Perhaps what happens is that there is readahead, but it's not sufficient
to parse more. Then we busy-loop here. What we could do is get the
length of the typeahed (or better: a hash) and if it's the same as last
time, ignore it.

> Since we do have a bunch different tests that started to fail I would
> really like to understand what is going on, might very well be that
> v8.2.4699 uncovered something we are doing wrong at our side.

> I also captured two channel logs, one where it fails and the other that
> pass (with
> sleep): https://gist.github.com/leitzler/c66e9a1b181e15516ff73cfdff530a14.
> The interesting part is at the end of broken.log where I manually kill the
> test at 115.17, but vim still remains running at 100% CPU afterwards:
>
> 0.944675 RECV on 0(sock): '[0,[85,"ex","normal 2dd"]]
> '
> 0.944682 : looking for messages on channels
> 0.944694 on 0: Getting JSON message 0
> 0.944699 on 0: Invoking channel callback <SNR>17_define
> 0.944770 : SafeState: reset: ins_typebuf()
> 0.944858 SEND on 0(sock): '[97,["callback",85,[""]]]
> '
> 0.944923 SEND on 0(sock):
> '[98,["function","function:GOVIM_internal_BufChanged",[1,9,11,-2,[{"lnum":9,"col":1,"added":-2,"end":11,"lines":[]}]]]]
> '
> 0.944936 on 0: Blocking read JSON for id 98
> 0.944941 : looking for messages on channels
> 0.944945 on 0: Waiting for up to 30000 msec
> 0.945009 RECV on 0(sock): '[96,["",""]]
> '
> 0.945017 : looking for messages on channels
> 115.174200 : raw terminal output: "^[[24;1H^[[m^[[0m"

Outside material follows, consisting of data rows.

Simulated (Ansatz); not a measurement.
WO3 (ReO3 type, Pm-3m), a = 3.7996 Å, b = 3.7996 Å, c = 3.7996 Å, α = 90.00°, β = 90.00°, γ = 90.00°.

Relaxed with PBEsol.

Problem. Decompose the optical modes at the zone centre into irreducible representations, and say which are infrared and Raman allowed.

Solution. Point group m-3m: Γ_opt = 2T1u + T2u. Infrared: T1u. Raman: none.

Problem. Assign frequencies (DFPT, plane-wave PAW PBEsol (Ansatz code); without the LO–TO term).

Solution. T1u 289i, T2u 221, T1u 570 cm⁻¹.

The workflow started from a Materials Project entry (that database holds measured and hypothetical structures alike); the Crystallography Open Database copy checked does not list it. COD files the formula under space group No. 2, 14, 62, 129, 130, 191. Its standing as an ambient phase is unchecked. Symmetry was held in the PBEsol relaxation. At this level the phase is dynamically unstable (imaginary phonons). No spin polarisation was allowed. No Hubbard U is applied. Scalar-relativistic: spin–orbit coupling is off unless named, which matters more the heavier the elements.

It says waiting for 30 sec, but there appears to be a gap of 115 sec.


--
Over the years, I've developed my sense of deja vu so acutely that now
I can remember things that *have* happened before ...

leit...@gmail.com

unread,
Apr 26, 2022, 8:01:31 AM4/26/22
to vim_dev
> Perhaps what happens is that there is readahead, but it's not sufficient
> to parse more. Then we busy-loop here. What we could do is get the
> length of the typeahed (or better: a hash) and if it's the same as last
> time, ignore it.

Yes, that sounds like a plausible explanation and a good idea. My C is unfortunately way too rusty to submit a patch, but I'd be more than happy to try out any patches if you'd like confirmation before pushing a change.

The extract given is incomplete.